You say it’s your birthday
Today is my 35th birthday and honestly, I can’t believe I’m 35. I know some of y’all are thinking 35 isn’t old and it’s really not, but it’s not an age I ever imagined myself being. Last year when I turned 34, I told P. “You know 34 is really the last age where you sound young.” He said “I hate to tell you, but 34 doesn’t really sound that young.” Oh, he’s a smooth talkin’ devil.
Gulley’s taking me to lunch today to celebrate. A real live adult lunch that won’t involve high chairs or chicken fingers cut up in a million pieces or a 9 month old throwing up saltine crackers. We’ll actually get to visit and laugh without someone saying “excuse me mama, excuse me mama, EXCUSE ME MAMA.”
Then tonight, I think P. is going to cook me a steak dinner which is one of my favorite things in the world. Give me a steak with some grilled jalapenos stuffed with cream cheese and I’m a happy girl or woman seeing as how I’m 35.
So, what did I think 35 would look like? I don’t know for sure, but I think it involved 3 kids in a minivan, being President of the PTA, not caring about fashion and how I looked, and having a husband that wore a suit to work everyday. I thought I would be very wise and very mature…you know, from all my life experience.
What does it look like now that I’m here? Well, I have one child and don’t know that I’m going to have another one, therefore we don’t really need a minivan. Caroline is 3, so while I may volunteer for the fall festival at her preschool, I’m a long way from President of the PTA. I still want to look cute in my jeans (although y’all know how I feel about the return of the skinny leg and I can’t even discuss this whole leggings and miniskirt thing) and read InStyle as soon as it comes out every month. And as far as my husband wearing a suit everyday, well P. is a youth minister and owns a landscape company, so unless he’s performing a wedding for someone, suits just aren’t that practical in the Texas heat.

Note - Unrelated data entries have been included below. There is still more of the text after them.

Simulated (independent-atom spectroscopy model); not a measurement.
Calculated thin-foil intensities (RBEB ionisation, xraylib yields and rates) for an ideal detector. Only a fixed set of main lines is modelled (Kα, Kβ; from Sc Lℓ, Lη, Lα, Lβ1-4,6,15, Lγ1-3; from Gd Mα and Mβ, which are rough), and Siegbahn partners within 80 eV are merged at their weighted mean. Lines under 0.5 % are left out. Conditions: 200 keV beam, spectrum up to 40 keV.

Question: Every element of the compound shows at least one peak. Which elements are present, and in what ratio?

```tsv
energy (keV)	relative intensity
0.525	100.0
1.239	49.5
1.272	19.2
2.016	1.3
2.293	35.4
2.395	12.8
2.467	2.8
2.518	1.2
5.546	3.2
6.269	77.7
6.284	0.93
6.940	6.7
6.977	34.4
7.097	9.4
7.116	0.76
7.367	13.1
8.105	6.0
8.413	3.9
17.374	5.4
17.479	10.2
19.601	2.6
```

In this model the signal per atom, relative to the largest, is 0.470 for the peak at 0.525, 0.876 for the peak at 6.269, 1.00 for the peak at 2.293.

As far as being wise and mature, well…I definitely have more wisdom now than I did in my twenties but honestly, that just means I have enough sense not to ride with a total stranger to Oklahoma City (a story for another time).
And can you be considered mature when you laugh every. single. time. that your child toots or holds her own nose when she poops?
I have to say that reality is better than anything I could have imagined. It may not be perfect, but who needs perfection? As a wise,mature 35 year old, I’ve learned that perfection isn’t all it’s cracked up to be.